This Rehearsal is being presented as a Relaxed Experience.

Relaxed Experiences are designed to make artistic spaces more welcoming and comfortable for neuro-diverse audience members, anyone on the autism spectrum, and people with sensory and/or communication disorders or learning disabilities. However, everyone can enjoy and benefit from the relaxed concert environment, including parents with babies and toddlers, individuals with Tourette’s syndrome, anyone who experiences anxiety, and folks who would simply like a more relaxed, easygoing atmosphere when attending a concert!

The WSO would like to acknowledge the support of our volunteers, Prelude Music, Canadian Mennonite University, and our Share the Music program for their support of this endeavour.

Daniel Raiskin, conductor

Known for cultivating a broad repertoire and looking beyond the mainstream for his strikingly conceived programmes, Daniel Raiskin has been the music director for the Winnipeg Symphony Orchestra since the 2018/19 season.

Daniel grew up in St. Petersburg, the son of a prominent musicologist, where he attended the celebrated conservatory in his native city. He continued his studies in Amsterdam and Freiburg, first focusing on the viola but was later inspired to take up the conductor’s baton.  He studied with maestri such as Mariss Jansons, Neeme Järvi, Milan Horvat, Woldemar Nelson und Jorma Panula.

Along with the WSO, Daniel was appointed Chief Conductor of the Slovak Philharmonic Orchestra in 2020/21, and Principal Guest Conductor of the Belgrade Philharmonic Orchestra in 2016/17.

During the 2021/22 season, Daniel took the Slovak Philharmonic and participated in a successful residency at at InClassica Festival in Dubai where they shared the stage with Rudolf Buchbinder, Gil Shaham, Daniel Hope and Andreas Ottensamer. The Philharmonic also toured Germany and Austria this past spring (2022) under Daniel’s leadership.

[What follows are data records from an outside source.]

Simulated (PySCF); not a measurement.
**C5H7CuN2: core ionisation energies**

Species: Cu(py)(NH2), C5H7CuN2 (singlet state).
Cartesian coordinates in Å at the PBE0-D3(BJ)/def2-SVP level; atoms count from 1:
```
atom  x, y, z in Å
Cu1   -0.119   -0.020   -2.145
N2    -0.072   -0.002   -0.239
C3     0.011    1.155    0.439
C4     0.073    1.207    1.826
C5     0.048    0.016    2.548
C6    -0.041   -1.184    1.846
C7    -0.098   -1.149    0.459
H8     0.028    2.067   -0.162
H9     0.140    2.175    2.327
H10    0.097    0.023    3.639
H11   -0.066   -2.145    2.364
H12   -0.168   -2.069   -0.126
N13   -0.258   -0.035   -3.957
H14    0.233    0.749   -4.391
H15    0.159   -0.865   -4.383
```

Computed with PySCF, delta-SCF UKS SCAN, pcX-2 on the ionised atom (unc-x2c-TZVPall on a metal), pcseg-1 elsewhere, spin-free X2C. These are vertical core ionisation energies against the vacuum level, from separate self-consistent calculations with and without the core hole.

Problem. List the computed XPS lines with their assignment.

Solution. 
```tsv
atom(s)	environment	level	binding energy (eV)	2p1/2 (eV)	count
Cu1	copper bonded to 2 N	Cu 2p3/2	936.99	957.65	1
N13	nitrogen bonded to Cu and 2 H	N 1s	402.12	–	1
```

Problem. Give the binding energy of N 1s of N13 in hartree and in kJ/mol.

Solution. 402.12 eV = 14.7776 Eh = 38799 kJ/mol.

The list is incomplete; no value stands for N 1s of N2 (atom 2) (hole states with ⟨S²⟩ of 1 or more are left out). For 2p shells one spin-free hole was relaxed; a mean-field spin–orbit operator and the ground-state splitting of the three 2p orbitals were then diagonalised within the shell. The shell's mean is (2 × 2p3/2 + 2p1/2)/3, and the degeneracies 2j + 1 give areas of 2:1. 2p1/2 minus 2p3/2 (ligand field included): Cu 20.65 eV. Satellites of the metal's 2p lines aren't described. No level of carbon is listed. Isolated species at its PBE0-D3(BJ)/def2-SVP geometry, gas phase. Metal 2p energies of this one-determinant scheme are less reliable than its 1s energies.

Program Notes by James Manishen

Symphony No. 3
Johannes Brahms
b. Hamburg / May 7, 1833
d. Vienna / April 3, 1897
Composed: 1882-1883
First performance: December 2, 1883 (Vienna), conducted by Hans Richter
Last WSO performance: 2013; Carlos Miguel Prieto, conductor

The summer of 1883 found Brahms visiting the German spa of Wiesbaden, which happened to be the home of “a pretty Rhineland girl’’ Brahms had met in January at the home of friends. A cordial friendship it became, though, typically, not leading to anything. Combined with the deaths of several friends plus a feud with his longtime champion Joseph Joachim, Brahms’s emotions (and obvious creative juices) were in full force that summer.

It had been six years since his Second Symphony. When the Third Symphony came along, it was almost universally acclaimed. “When I look at the Third Symphony of Brahms,’’ the great English composer Sir Edward Elgar wrote, “I feel like a tinker.’’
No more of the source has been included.